North Korea has protested the suspension of U.S. fuel shipments to the impoverished country following its admission last fall of a secret nuclear weapons program. The North says it will resolve U.S. security concerns if Washington signs a nonaggression pact.

To many, the steps are a ploy by a desperately poor and isolated nation to trade its nuclear programs for much-need assistance and diplomatic ties. On Monday, White House press secretary Ari Fleischer accused North Korea of attempting blackmail.

But the KCNA report on Tuesday said North Korea's recent moves were prompted by Washington's aggressive attitude. While denying that Pyongyang posed a threat to the world, the report said the country was ready to fight any military moves against it.

The denial of brinkmanship came a day after U.S. Assistant Secretary of State James Kelly suggested the possibility of American energy aid to North Korea once the nuclear issue is resolved.

On Tuesday, Kelly met President Kim Dae-jung's two top security advisers — Lim Dong-won and Yim Sung-joon. Lim was instrumental in setting up Kim's historic summit with North Korean leader Kim Jong Il in 2000.

"Both sides reaffirmed that they should respond calmly and discreetly to North Korean actions under the principle of resolving the problem peacefully and diplomatically," the presidential office said in a news release.

The two sides also agreed to seek cooperation from Russia, China and the U.N. International Atomic Energy Agency for an "early and peaceful" resolution to the standoff, the release said.

Pyongyang appeared to dismiss such efforts, though analysts regards its harsh rhetoric as an attempt to push Washington into talks.

"The Bush warlike group has finally decided to provoke a war of aggression against North Korea, though it talks about `dialogue' and `security assurance,'" the state-run Rodong newspaper said in a commentary carried Tuesday on KCNA.

In an interview last week with The Washington Post, Secretary of State Colin Powell reiterated that the United States "had no aggressive intent." But he said the North Koreans apparently want formal assurances the United States won't attack.

North Korean state-run media also reported that rallies in support of the withdrawal from the nuclear pact were held on Sunday and Monday in the northwest of the country and in Kaesong city, close to the border with South Korea.

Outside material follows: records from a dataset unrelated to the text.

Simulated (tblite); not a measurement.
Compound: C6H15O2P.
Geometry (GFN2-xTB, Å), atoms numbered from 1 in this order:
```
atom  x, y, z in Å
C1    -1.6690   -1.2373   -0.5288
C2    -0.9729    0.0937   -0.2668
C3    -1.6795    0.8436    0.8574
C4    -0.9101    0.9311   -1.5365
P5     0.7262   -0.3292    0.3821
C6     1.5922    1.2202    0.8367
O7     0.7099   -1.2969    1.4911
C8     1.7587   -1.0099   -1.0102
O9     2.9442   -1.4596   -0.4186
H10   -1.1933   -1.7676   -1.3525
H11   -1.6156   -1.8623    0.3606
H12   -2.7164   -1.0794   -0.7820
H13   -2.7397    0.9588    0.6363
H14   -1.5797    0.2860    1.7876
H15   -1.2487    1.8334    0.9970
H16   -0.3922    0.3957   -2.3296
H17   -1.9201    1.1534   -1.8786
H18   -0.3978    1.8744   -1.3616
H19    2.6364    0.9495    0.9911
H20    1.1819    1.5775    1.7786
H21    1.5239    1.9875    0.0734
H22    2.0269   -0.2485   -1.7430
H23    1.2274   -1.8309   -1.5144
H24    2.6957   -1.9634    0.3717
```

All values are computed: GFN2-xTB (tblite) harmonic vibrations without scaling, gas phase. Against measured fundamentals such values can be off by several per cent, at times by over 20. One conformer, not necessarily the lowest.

The international effort to defuse the confrontation and dissuade Pyongyang from building nuclear weapons widened on Tuesday when envoys from the United Nations and Australia headed to North Korea.

Murray McLean, Australia's Foreign Affairs Department's first assistant secretary for North Asia, said in Beijing en route to Pyongyang that he would express "our strong views" against nuclear proliferation.

Maurice Strong, a special adviser to U.N. Secretary-General Kofi Annan, said he would try to assess North Korea's needs for foreign food aid.